Road to the Khyber Pass, Afghanistan, 1956 by Marc Riboud
Rubin Museum of Art, New YorkAt the border, guarded by the famous Khyber Rifles, it was quite comical. The frontier guards on the other side are not at all friendly, and stand scowling at us fingering their rifles, while our guards piled out and took up strategic positions while we looked over the fort there and generally looked around, dominated by the enormous rocky mountains all around, a sniper’s paradise. All went well however, there were no incidents and we retired unharmed and got back to Peshawar just after it got dark. It’s not much better really than it was in the stormy days of the North West Frontier, and it’s quite thrilling to see the old forts and places that meant so much 50 and 100 hundred years ago when so many of our soldiers were wiped out trying to keep the Afghans and Wazirs and all those nasty wild tribesmen out of India. Just like Kipling and all the stories of the Indian Army.
I stayed the night with the Administrative Officer in Peshawar, who’s just got back from a tour of inspection of the frontier provinces (under armed escort) and the sniping and tribal warfare is a serious problem, they’ve all got guns and use them, and no-one ventures outside the barbed wire (and even sandbagged) settled areas after dark. They’re a murderous looking lot! Before dinner we went down into the bazaar (very eerie after dark) for half an hour and looked around their pottery, cloths, slippers with curly toes, (here a drawing of a curly toed slipper) and their clothes, and I was given a demonstration by a reasonably friendly cutthroat of their knives and swords and battle-axes, very ugly looking, and of course all on sale in the bazaar, together with the very efficient guns which they make themselves, excellent copies of army rifles. Afterwards we talked until half past midnight about the harvest there and so on, all most instructive.
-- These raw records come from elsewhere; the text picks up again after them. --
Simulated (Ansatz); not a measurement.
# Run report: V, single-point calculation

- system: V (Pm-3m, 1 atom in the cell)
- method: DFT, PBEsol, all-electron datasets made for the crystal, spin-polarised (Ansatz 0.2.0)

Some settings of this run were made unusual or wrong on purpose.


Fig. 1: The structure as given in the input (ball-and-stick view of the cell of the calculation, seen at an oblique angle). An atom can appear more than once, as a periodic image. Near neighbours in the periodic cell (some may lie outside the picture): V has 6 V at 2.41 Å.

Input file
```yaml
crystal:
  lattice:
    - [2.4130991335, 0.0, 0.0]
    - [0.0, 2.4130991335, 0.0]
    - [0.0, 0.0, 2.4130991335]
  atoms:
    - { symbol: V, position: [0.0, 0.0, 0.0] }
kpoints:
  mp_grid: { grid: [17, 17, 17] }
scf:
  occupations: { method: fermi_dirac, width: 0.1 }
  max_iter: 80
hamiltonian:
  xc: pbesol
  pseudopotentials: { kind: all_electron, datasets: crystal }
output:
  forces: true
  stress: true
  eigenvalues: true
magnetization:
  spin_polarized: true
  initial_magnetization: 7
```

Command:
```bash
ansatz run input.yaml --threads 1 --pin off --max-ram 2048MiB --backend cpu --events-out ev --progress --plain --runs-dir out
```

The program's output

Very thrilling, and undoubtedly the highlight of this cruise, and the few of us who went are very much envied by everyone else on board. My luck is phenomenal! We flew back this morning, a quiet uneventful trip, 4 1/2 hours, incidentally the distance by road to the frontier is just over 1,000 miles, so I’ve really penetrated a long way inland for a sailor! This afternoon I’ve been around Karachi in our jeep, the first chance I’ve had of seeing the city itself, and what a shambles it is, particularly the refugee area full of refugees from India, living in straw shanties, no sanitation or water, the smell is overpowering! The population has gone up from 3 hundred thousand to 14 hundred thousand with all the refugees streaming in from India, and it’s a real shambles.
They use enormous camels for pulling carts here, and we even saw dead one lying by the roadside, no doubt overworked! I’m quite surprised how many different sorts of camels there are; the ones here are quite different from those in Arabia and Oman, and the ones up North are much "shaggier". There seem to be 4 different varieties. Tonight we’ve had our official party on board, and tomorrow we leave for Bombay. What a hectic 5 days these have been, all worthwhile though, very instructive, I’m becoming quite an expert, an ambassador even. I was shivering this morning, and I’m sweating again tonight, what a life! Last night I was sitting over an enormous log fire, I’m just in my pants tonight!
Another letter from you today, jolly good, I’m glad you liked your chocolates, you should get flowers on your birthday. I’m glad you’re all well, I’ve put a card in for Susan, and stamps for Penny. Cheerio my love, I’m exhausted tonight, I love you and have such a lot to tell you, I hope I don’t forget it all.
Your Own Everloving Ken xxxxxxxx
At Sea - Friday, December 9
Hello Honey,
An uneventful day at sea today, except that we’ve seen lots of whales, gambolling playfully, and spouting all over the place, quite interesting, the first I’ve seen. I’m getting quite an old sea-dog really, seeing all these things (not so much of the "old"!). last night we had a film on the quarter deck, "The Conquest of Everest" in colour, magnificent scenery, quite breath taking. They must be mad to go up such awful places though, I don’t think I’d fancy that. It’s a pity it wasn’t clearer when I was up the Khyber, it should be possible to see the Himalayas and even Everest from there, especially in an aircraft 9,000 feet up.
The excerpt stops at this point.